Kleinian groups: Problems 5–14.
In the 60’s, Lipman Bers constructed an embedding of Teichmüller space as a bounded domain in \({\mathbb C}^n\). He deduced using a topological argument that most points in the frontier of this embedding did correspond to Kleinian groups which are degenerate, in the sense that they are not geometrically finite (see also [G]). Explicit examples of degenerate groups had been given by Troels Jørgensen in [Jo1] (see also [Jo2], a preprint from around 1975 which describes the fundamental domains for doubly degenerate once punctured torus groups). But before Thurston, no general geometric properties of degenerate Kleinian groups had been established. For proving the Hyperbolization Theorem, Thurston needed to consider those Kleinian groups and he began their study. Problems 5 to 14 address mostly those groups.
5. Are all Kleinian groups geometrically tame?
Let \(G\) be a finitely generated Kleinian group with infinite covolume that we will also suppose without parabolic elements for this exposition. By a Theorem of Peter Scott, the quotient manifold \(N={\mathbb H} ^3/G\) has a compact core, i.e.,, a codimension 0 submanifold \(M\) such that the inclusion \(M\hookrightarrow N\) is a homotopy equivalence. Each component of \(\partial M\) separates the interior of \(M\) from an end of \(N\). The groups studied by Thurston in §8 and §9 of [Th1] have the following two properties: (1) \(M\) is boundary-incompressible (i.e., \(G\) does not split as a free product or as an HNN extension over the trivial group) and (2) \(G\) is a limit of geometrically finite groups (i.e., the inclusion homomorphism \(G\to \mathrm{PSL(2},{\mathbb C})\) is a limit of group embeddings \(\rho _i : G\to \mathrm{PSL(2},{\mathbb C})\) such that for all \(i\), the manifold \({\mathbb H}^3/\rho _i (G)\) has a compact core with convex boundary). A consequence of (1) is that for any boundary component \(S\) of \(\partial M\) bounding an end \(E\), the inclusion \(S \hookrightarrow E \) is a homotopy equivalence. Thurston introduced the notion of pleated surface (also called uncrumpled surface in [Th1], §8). He showed that when \(G\) satisfies (2), then each end of \(N\) is geometrically tame, i.e., either \(E\) is geometrically finite, or there exists a sequence of pleated surfaces \(f_i : S\to E\) homotopic to the inclusion map \(S\hookrightarrow E\) and such that the maps \(f_i\) tend to \(\infty\). The existence of this sequence has two important consequences. First \(N\) is topologically tame: it is diffeomorphic to the interior of a compact 3-manifold. Second, \(N\) is analytically tame, a property that implies in particular that \(G\) satisfies the Ahlfors conjecture which says that the Lebesgue measure of the limit set of any finitely generated Kleinian group is \(0\) or \(1\); even more, analytical tameness implies that the action of \(G\) on its limit set is ergodic when this limit set has full measure. The notion of “geometric tameness” which appears in Problem 5 is this one. As indicated before, Thurston had solved this problem for the Kleinian groups which satisfy (1) and (2) in [Th1].

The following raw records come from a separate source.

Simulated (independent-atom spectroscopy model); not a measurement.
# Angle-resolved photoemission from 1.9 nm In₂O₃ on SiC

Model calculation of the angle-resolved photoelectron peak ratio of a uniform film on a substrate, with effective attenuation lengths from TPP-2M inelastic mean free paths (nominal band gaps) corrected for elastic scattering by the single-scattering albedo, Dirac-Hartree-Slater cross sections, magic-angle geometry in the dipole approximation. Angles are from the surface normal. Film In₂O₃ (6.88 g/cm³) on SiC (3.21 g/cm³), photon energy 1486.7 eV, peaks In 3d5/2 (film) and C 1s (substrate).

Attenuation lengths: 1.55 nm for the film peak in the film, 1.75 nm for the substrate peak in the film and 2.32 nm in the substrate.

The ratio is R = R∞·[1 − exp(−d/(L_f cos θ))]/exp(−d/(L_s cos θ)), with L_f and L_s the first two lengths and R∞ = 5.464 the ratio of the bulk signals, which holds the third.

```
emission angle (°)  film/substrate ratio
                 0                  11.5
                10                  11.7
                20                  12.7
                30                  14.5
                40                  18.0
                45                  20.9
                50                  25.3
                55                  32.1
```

The first breakthrough on Problem 5 is due to Francis Bonahon. He shows in [Bon1] that any finitely generated Kleinian group is geometrically tame when it satisfies property (1). In fact, his theorem applies to groups \(G\) which satisfy a property weaker than (1), which requires that no parabolic element of \(G\) is conjugated to an element which is contained in a factor of a decomposition of \(G\) as a free product or as an HNN extension over the trivial group. One of the tools that Bonahon introduced in his proof are the geodesic currents; these are the transverse measures to the geodesic foliation on the unit tangent bundle of \(S\). Those objects had been much studied before, in particular in the context of Anosov flows, but they were considered by Bonahon as a natural generalization of the notion of measured geodesic laminations.
The next important progress on Problem 5 after Bonahon is due to Richard Canary: he shows in his thesis, using a beautiful branched covering trick, that, when \(N={\mathbb H}^3/G\) is the interior of a compact 3-manifold, then it is geometrically tame [Ca1]. In the 70’s, Al Marden had conjectured that for any finitely generated Kleinian group \(G\), \({\mathbb H}^3/G\) is topologically tame, meaning that it is the interior of a compact manifold [Ma]; this Marden tameness conjecture is Problem 9 from Thurston’s list. Therefore, if the Marden conjecture is true, it will follow from Canary’s theorem that any Kleinian group is geometrically tame.
9. Are all Kleinian groups topologically tame?
The Marden conjecture was proven in 2004 independently by Ian Agol [A2] and by Danny Calegari and David Gabai [CG] following distinct approaches. Teruhiko Soma gave a simplification of the argument of Calegari-Gabai [Som] making use of the notion of “disk-busting” that Agol used. Brian Bowditch exposes a self-contained proof in [Bow1] which simplifies the original approach and avoids in particular the use of the “end-reductions” as in the previous references. Canary surveys the history and applications of the tameness theorem in [Ca4].
10. The Ahlfors measure \(0\) problem.
Lars Ahlfors showed in [Ah] that if \(G\) is a geometrically finite Kleinian group, then its limit set either has measure 0, or is equal to the whole sphere and he conjectured that the same holds for any finitely generated Kleinian group. Thurston had shown in [Th1] that when a Kleinian group is geometrically tame and indecomposable, then it satisfies the Ahlfors conjecture (and furthermore the action of \(G\) on the boundary of \({\mathbb H}^3\) is ergodic when its limit set has full measure). In [Ca1] Canary shows how to adapt Thurston’s argument to the decomposable case. Therefore the Ahlfors conjecture follows from the positive answer to the geometric tameness question (Problem 5) which follows from the truth of the Marden conjecture (Problem 9).
11. Classify geometrically tame representations of a given group.
This problem is the Ending Lamination Conjecture. It comes with
12. Describe the quasi-isometry type of a given group.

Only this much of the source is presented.